As underwriting standards loosen during periods when capital markets become increasingly favorable to borrowers, an easing, or outright elimination of financial covenants invariably follows. Regardless of the lending environment, credit agreements will contain relatively standard affirmative and negative covenants that define what behaviors are allowable and expected from borrowers.

Affirmative covenants require borrowers to take certain actions such as providing financial statements, complying with tax and other laws, and maintaining adequate insurance. Negative covenants limit actions that borrowers can take without a lender’s permission such as borrowing additional capital, paying dividends to shareholders, selling significant assets, or other actions that may affect collateral or the ability to repay the loan. Because financial covenants are of a less boiler-plate variety and are typically more impactful to the operations of the business, they will be the focus of this piece.
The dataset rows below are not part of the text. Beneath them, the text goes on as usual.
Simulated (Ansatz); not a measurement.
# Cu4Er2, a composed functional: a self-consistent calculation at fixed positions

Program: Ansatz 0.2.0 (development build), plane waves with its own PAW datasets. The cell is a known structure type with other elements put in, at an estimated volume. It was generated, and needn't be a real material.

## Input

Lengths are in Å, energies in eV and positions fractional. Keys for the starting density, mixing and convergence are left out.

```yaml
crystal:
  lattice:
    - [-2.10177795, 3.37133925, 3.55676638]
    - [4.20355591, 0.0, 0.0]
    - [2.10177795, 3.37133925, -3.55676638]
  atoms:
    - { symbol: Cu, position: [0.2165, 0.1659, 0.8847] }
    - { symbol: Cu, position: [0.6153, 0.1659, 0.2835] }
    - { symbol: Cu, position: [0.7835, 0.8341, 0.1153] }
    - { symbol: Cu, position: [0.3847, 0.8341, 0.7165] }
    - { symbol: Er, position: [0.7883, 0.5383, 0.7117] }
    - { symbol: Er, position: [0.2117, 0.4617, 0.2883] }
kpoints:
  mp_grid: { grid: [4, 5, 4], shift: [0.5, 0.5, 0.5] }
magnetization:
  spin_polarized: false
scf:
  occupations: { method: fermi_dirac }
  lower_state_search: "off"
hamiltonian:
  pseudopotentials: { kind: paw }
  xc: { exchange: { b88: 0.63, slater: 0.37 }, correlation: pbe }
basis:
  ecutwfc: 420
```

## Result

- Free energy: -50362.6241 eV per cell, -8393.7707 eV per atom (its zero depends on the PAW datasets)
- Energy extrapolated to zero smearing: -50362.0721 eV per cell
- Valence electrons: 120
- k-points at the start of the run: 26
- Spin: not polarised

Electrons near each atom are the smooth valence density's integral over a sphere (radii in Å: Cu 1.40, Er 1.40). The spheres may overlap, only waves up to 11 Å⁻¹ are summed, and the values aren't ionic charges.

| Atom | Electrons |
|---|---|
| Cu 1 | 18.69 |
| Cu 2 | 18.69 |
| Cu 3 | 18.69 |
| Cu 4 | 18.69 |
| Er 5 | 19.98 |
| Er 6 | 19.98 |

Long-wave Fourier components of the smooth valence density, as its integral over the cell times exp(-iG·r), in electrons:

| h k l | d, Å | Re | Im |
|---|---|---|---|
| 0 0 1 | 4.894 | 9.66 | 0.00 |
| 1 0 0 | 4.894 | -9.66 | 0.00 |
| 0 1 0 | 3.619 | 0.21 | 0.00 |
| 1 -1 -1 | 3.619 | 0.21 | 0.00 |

The covenant package is one of the most important aspects of a loan for any borrower to understand and consider prior to partnering with a lender. The approach to financial covenants varies greatly among venture lenders and can be loosely categorized in order of stringency from no-covenant, to covenant-lite, to more standard covenant packages.

While exceedingly important, covenants are just one set of requirements that should be considered holistically along with the rest of the terms of a loan. While borrowers tend to prefer fewer and looser covenants, that approach may make sense, all else being equal. However, lenders tend to consider loans without covenants to add an extra layer of risk to the credit and seek to compensate for that risk with a higher return. Borrowers should also consider factors other than the contractual terms contained within the four corners of the credit agreement.

While covenant-lite or no-covenant loans can sound appealing to a borrower, financial covenants play an important role for the companies that we partner with. Covenants are crucial for aligning expectations of all stakeholders, including management, the board of directors, equity investors, and the lender. Financial covenants set parameters, or guardrails, around the business operations that are mutually agreeable to the stakeholders. Covenants are formulated using a multi-year business plan that reflects expectations for topline growth while managing to a certain level of operating expenditures. Financial covenants help build consensus around the operational plan for the business over the coming quarters and years.

The most common financial covenants found in venture debt agreements are structured around revenue, EBITDA, and cash or liquidity. While the minimum cash covenant may fluctuate or step down over time, the most frequent practice is to set a minimum cash level that must be maintained at all times throughout the life of the loan. On the other hand, performance-based covenants will be set at levels that reflect the minimum expected revenue and/or EBITDA for a given measurement period, be it the trailing quarter or trailing twelve months.

Setting financial covenants is a process unto itself and is another reason why including covenants with a loan is important and constructive. Not only do covenants align expectations, but the process of setting the appropriate levels affords the borrower and lender the opportunity to better understand each other and test their ability to work collaboratively on opposing or contentious issues. The process can also serve as an important signal for the borrower as to how well their lender truly understands their business and industry, and how willing their lender is to be flexible when necessary. The iterative nature of the process benefits both parties by providing opportunities for learning and dialogue. The additional communication will help the lender to even better understand the needs of the borrower and the drivers of their business.

Most financial covenants are set at 20%+ below levels reflected in the base case business model to allow for forecasting uncertainties and inevitable fluctuations in business outcomes that are not necessarily reflective of performance, such as macro forces outside of management’s control. If the borrower fails to meet covenant levels, it usually indicates that the business is not executing to the stakeholders’ expectations, regardless of the root cause(s).

A covenant miss is an invitation for the stakeholders to come together to examine the factors that contributed to the underperformance relative to plan. It requires a healthy reflection on the state of the business and forces a discussion about what changes to the business, if any, should be implemented.

While entrepreneurs tend to be eternal optimists, lenders tend to be much more focused on risk and potential downsides. These polar opposite lenses, when combined and focused inwardly on the business, can be a potent force for understanding the drivers of the missed expectations. Identifying the drivers of underperformance is necessary for enacting changes that will ultimately improve the business and lead to better outcomes for all parties. This exercise enables a resetting and realignment of expectations amongst the stakeholders to reflect the current environment, condition of the business, and any other changes since the loan was underwritten.

Understanding your lender’s approach to covenants and how to go about setting appropriate financial covenant levels is such a critical aspect to starting a relationship with a lender that we explore demystifying the covenant setting process in a separate piece.